1 Feb 2015: Recognizing your Common Speliing Mistakes

It didn’t take long for me to recognize certain unwelcome patterns in my writing when I began to edit my books in earnest.  Some of my mistakes were because when I write, I type so fast when I’m trying to keep up with my mind that my fingers seem to take their own short cuts.  Other errors were that I’d unwittingly been spelling a word wrong all my life.  Take wheelbarrow.  Okay, I’ll admit something embarrassing.  I always thought it was spelled wheel barrel.   In my mind it made sense.  It was like a barrel, with wheels on it.  Duh … I will say in my defense that I don’t think I ever saw it written out growing up, but my father certainly used his wheelbarrow a lot, and where I come from, it’s pronounced barrel, not barrow.

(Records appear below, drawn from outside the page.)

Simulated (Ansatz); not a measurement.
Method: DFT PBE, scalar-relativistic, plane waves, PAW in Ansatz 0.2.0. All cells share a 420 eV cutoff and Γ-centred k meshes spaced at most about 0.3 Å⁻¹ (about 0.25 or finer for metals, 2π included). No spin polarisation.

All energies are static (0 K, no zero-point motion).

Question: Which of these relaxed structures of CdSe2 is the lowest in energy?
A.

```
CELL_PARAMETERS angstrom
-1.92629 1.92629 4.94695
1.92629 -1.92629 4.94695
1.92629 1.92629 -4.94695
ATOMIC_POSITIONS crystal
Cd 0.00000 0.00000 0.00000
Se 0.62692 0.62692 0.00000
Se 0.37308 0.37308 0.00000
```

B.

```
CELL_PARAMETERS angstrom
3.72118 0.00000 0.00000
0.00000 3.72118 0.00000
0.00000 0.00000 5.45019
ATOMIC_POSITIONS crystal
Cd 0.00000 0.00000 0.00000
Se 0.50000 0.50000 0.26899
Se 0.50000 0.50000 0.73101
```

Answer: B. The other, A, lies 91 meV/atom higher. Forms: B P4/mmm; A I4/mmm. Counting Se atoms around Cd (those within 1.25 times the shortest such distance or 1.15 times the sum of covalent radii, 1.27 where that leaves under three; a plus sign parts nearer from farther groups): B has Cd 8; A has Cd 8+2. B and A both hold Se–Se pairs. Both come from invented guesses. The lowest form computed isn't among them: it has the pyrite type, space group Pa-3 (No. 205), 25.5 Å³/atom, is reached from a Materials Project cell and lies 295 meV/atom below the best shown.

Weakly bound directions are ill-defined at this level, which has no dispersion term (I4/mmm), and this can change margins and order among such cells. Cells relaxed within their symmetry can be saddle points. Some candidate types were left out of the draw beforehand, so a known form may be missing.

Another foible of mine, is that I type so fast that I sometimes type all the write letters in a word, but not in the right order.  Becuase is a word I do this to a lot.  I’ll type the word out becuase, switching the a and u around.   I also type that as taht.  Or if I want to type “it was as if it never happened,” I’ll type “it wa sas ifi t never happened.”  Right letters, right order, just wrong spacing.  Honestly, it’s very annoying.

I think my favorite of my weird typos is how I commonly type and extra apostrophe in a contracted word.  Can’t will be can’t’ and didn’t will be didn’t’.    I still do this to this day and it’s super irritating.

But on the upside, I’ve recognized where I go wrong and this is one of the reasons, when my mother was reading my final draft of my latest book, she commented on how few typos I had.

I was thinking a lot about this yesterday when I was reading someone else’s manuscript.  He has his own little errors he’s commonly making.  His aren’t like mine though, which are mistakes of speed, his are mistakes of ignorance.  He just hasn’t studied how to write fiction.  His consistent errors are that he is commonly putting the period after quotation marks.  “I’m going to the store, honey”.  for example.  The period should be inside the end quotation mark, not after.  Sometimes he does it right, sometimes he does it wrong.

His other error is that he isn’t putting a comma at the end of a quote in a sentence.  Example:  “I’m going to the store” Frank said as he walked out the door.  There should be a comma after store.

At least for him, once he’s mastered these little things, he shouldn’t make his mistakes anymore.  With me, it’s a little different.  I have the slightest touch of dyslexia.  Forget numbers, I’m hopeless at numbers, but I have to fight to keep my common typos out of my writing.  But the first step is recognizing what you do on a consistent basis, once you do, you can really improve the quality of that first draft and make your editing process that much easier.